Overall, Cal compiled an impressive 20-4 record in 2017, highlighted by noteworthy wins over rivals UCLA and Stanford, as well. Surely, the goal this season will be earning those top-notch victories in the postseason, when they matter most. Luckily, the Bears return many key players from that championship squad two years ago to help them toward that goal.
Cal will be led by All-American seniors Johnny Hooper and Odysseas Masmanidis, who ranked second and third, respectively, in scoring for the team last season. Hooper is closing in on becoming Cal’s all-time leading goal scorer as he enters his final campaign for the Bears. Unfortunately, they will have to find a way to fill Hooper’s presence early in the season, as he will miss time with the Bears to fulfill obligations with Team USA at the upcoming World Cup.
The Bears will also have to replace graduated starters Luca Cupido and Kevin LeVine. LeVine started a majority of the games in goal and led the team with 204 saves on the season. Cupido, last year’s MPSF Player of the Year and a four-year All-American, was the top scorer on the 2017 squad, with 58 goals. With big shoes to fill in key positions, the Bears have to transition toward finding a way to win without those integral pieces from a season ago.

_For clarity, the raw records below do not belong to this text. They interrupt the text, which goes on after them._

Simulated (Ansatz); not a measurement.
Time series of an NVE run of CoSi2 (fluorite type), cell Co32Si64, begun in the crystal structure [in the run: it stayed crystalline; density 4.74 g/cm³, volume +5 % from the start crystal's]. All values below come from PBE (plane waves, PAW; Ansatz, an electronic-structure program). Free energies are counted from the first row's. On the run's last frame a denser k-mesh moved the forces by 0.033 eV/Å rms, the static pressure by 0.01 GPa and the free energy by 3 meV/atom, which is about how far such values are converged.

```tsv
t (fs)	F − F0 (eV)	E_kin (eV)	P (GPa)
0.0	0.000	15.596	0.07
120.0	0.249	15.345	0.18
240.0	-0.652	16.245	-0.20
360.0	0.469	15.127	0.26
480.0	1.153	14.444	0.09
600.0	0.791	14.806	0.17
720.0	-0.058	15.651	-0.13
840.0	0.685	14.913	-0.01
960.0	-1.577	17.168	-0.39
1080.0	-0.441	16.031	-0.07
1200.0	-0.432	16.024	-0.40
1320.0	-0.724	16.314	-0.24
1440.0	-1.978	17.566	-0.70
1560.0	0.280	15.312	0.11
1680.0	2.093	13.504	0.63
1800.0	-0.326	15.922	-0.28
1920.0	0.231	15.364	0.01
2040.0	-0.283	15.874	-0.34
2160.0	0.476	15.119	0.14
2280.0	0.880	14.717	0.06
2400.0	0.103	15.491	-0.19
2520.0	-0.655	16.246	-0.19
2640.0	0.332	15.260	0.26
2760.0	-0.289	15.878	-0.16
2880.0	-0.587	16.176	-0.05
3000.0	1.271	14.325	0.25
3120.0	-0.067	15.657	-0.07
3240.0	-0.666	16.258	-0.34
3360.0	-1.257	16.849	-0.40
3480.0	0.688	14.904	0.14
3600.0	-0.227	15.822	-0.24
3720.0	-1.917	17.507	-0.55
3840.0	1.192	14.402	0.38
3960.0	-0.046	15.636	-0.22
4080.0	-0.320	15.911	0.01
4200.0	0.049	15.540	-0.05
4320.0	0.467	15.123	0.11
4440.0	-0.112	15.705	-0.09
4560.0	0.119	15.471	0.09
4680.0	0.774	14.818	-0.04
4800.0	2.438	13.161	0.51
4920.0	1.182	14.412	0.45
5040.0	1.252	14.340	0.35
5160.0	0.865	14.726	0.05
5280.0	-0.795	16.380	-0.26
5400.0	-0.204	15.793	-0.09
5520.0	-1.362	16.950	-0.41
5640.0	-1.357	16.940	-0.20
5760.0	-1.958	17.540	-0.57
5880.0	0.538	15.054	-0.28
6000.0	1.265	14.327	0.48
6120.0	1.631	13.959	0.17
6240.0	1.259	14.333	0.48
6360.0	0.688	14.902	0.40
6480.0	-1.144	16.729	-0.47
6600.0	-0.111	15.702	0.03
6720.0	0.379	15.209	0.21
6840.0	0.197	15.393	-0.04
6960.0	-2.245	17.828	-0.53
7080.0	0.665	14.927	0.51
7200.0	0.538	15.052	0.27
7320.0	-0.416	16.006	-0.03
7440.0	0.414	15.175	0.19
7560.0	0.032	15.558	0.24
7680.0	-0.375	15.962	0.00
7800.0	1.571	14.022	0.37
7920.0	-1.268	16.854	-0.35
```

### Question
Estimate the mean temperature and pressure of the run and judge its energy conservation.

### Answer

“Obviously, you just don’t replace players at the caliber of Luca, but we have some really talented players that were behind him like Johnny Hooper and Odysseas that will give us that offensive punch this year,” Everist said.
The Bears open their 2018 season at the Triton Invitational in San Diego against Air Force on Saturday. While most eyes will be on the football team at its season opener in Berkeley, the men’s water polo team will be enjoying the SoCal sunshine and setting itself up for another winning season.